“I Am Going Where I Belong,” stirring coming-of-age tale about Haitian history
The main character, Hans Leger hails from a privileged family in Haiti, knowing only the wealth and luxury. When his chauffeur makes a stop in downtown, Leger sees the harsh realities of life: poverty, hunger, despair, piles of waste mounting, infested with flies, and an overall sense of chaos. Unfortunately, many of these realities still exist in Haiti today.
In the midst of a democratic presidential election, the victor will inherit a torn country which is battling a cholera epidemic—that has already killed thousands living in remote areas— and is still in the recovery and reconstruction stage after the devastating earthquake. Described in more vivid and grim terms in the book, Hans Lindor sums up Haiti’s existence in one sentence: “The existence of the Haitian people seems based on despair, vicissitudes, and destitution.”
I am Going Where I Belong revolves around the cold-blooded murder of Hans Leger’s father and gang rape of his mother. Removed from their wealthy status, Hans and his family move to Florida where they are essentially the same people that Hans Leger watched from the car in downtown Haiti—destined to poverty. Surrounded by violence, poverty, and racism, Hans manages to launch his writing career and lift his family out of poverty.
Written masterfully by Hans Lindor, one of the moving images of the book—at the beginning—describes Hans Leger looking on as a fifteen-year-old girl is forced into prostitution. Though this is a fictional tale, it is not far from reality. The Miami Herald reports that earthquake survivors are being smuggled into the Dominican Republic and used as prostitutes, drug peddlers, and beggars. It is astonishing to see innocent individuals at the mercy of their grim circumstances. The question arises, however, that if the Haitian Diaspora continues, who will be left to save the nation and restore peace and order?
Despite the tragedy-filled events of the book, I Am Going Where I Belong sends the message of hope, positive thinking, and overcoming adversity and hardship. The fact is that many Haitians have fled the country in fear for their lives. Democracy is practically invisible while the state of nation has been unchanged for decades. To this day, it remains vulnerable, treacherous, and violent.

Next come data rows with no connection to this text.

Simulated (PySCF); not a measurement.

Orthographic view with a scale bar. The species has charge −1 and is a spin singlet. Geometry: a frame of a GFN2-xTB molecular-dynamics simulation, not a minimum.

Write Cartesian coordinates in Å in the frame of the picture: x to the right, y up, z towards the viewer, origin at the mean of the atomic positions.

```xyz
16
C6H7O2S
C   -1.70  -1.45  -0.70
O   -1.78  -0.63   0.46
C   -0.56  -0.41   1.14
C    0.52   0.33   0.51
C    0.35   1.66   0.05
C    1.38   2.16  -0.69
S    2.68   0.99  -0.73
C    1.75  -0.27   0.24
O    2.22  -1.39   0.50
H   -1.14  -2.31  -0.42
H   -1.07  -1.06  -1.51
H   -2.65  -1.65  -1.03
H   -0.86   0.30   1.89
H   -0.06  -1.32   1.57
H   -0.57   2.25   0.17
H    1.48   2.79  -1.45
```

Ultimately, I Am Going Where I Belong demonstrates that one can overcome social hardships. An award-winning novelist, screenwriter and playwright, Hans Lindor uses his extenuating life experiences to advocate against violence—both in the book as well as public speaking stints in Michigan, Ohio, Indiana, and Florida. His message is clear and simple: never let racial barriers, poverty, or hopelessness rob you of your dreams and prevent you from achieving greatness.